Movies: The Florida Project, Voyeur
Two movies that revolve around cheap motels, one very good and one....problematic, to say the least.
The Florida Project
Directed by Sean Baker, whose 2015 film Tangerine made waves on the indie circuit, The Florida Project is a small movie with a big and complicated heart. The film focuses on 6-year-old Moonee, a sassy scamp of a girl who lives in a motel with her mother, Halley, and spends her days causing mischief with her friends Jancey and Scooty. While the film is ostensibly about the innocence of childhood, Baker almost immediately pulls back the curtain to reveal how fucked up and precarious Moonee's world actually is. Her mom is little more than a child herself--probably in her early 20s, no job, incredibly bad attitude toward those who only try to help her. In short, she's a terrible mother. While not abusive, per se, Halley's choices impact Moonee's life in ways neither Moonee nor Halley fully comprehend. If The Florida Project isn't excellent marketing for birth control and the morning-after pill, I don't know what is.
The motel where they live is owned by Bobby, who is played with deep wells of compassion by Willem Dafoe, the biggest star of the movie. Technically, Halley and the other women (all with small children) who live there are not legally allowed to take up permanent residence, but Bobby makes exceptions for them all despite the fact that Halley yells at him and causes him all sorts of trouble. Bobby acts as a de facto father figure to Moonee, Scooty, and Jancey who spend their days running around unsupervised (the film takes place over the summer, so they're not in school). I don't even have kids, yet I was cringing to see these little ones running along busy streets and exploring abandoned houses filled with debris.

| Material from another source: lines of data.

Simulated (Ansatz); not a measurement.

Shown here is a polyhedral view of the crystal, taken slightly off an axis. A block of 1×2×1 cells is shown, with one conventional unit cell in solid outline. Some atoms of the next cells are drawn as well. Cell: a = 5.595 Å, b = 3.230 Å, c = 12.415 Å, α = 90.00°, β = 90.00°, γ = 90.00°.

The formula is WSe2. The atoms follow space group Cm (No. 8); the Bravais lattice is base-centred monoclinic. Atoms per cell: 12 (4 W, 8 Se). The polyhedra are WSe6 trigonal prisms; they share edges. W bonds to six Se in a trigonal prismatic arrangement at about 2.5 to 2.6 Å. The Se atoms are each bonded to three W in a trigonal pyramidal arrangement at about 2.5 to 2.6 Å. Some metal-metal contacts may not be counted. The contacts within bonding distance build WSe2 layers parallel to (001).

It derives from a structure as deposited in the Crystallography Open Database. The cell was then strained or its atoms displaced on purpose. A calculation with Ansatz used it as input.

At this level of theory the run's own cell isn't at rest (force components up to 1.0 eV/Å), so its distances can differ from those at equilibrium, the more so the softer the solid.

But Baker didn't make this movie to shit on Halley and the other residents living hand-to-mouth. He shows a side of poverty most people (especially people who go see artsy movies like The Florida Project) never get to see. Social conservatives will shit themselves from scene one, in which children have a bit of fun spitting on parked cars and calling the adult woman who chastises them a "bitch". Is there something that's the opposite of a wet dream? Because this movie is whatever that is to conservatives who are anti-welfare, anti-sex work, and anti-single mothers. It hits on nearly every stereotype of the poor that conservatives believe: that they're entitled, lazy, and immoral. BUT, by showing this hard knock life through the eyes of children, Baker humanizes both the children and the adults and shows how difficult it is to break the cycle of poverty. He also shows how even a "bad mother" can have her moments of deep love and caring: when Halley takes Moonee and Jancey to see fireworks for Jancey's birthday and presents her with a Little Debbie's cupcake with a candle stuck into it to serve as a birthday cake. Ill-equipped moms have hearts too.
The Florida Project's saving grace is its humor and its honesty. The movie is actually hilarious, mostly due to Moonee and her friends' antics. And when I say it's an honest, I mean that Baker doesn't pull any punches: he does not romanticize poverty nor does he portray poverty as a living hell. He doesn't put the poor on a pedestal. There are no noble Bob Cratchits in this movie.
At the end of the day, The Florida Project is just a slice of life...a kind of life that many, many people live filled with struggles, hustling, and trying to take your pleasure where you can find it. Baker honors that and asks us not to close our eyes and shut our ears to the stories of people who live a harder life than we live.
Grade: A-
***
Voyeur
Released on Netflix, Voyeur is a documentary about a man, one Gerald Foos, who bought a Colorado motel with the sole purpose of spying on people who stayed there. He created little vents in the ceiling of each of the rooms so that he could spy, unseen and unheard by the residents as they watched TV, argued, and had sex. Foos did this for years without ever being caught until he sold the motel.
This documentary shows Foos' relationship with iconic journalist Gay Talese, who wrote a story about Foos titled "The Voyeur's Motel" for The New Yorker in 2016 and recently released a book about the story of the man who peeped on people for years.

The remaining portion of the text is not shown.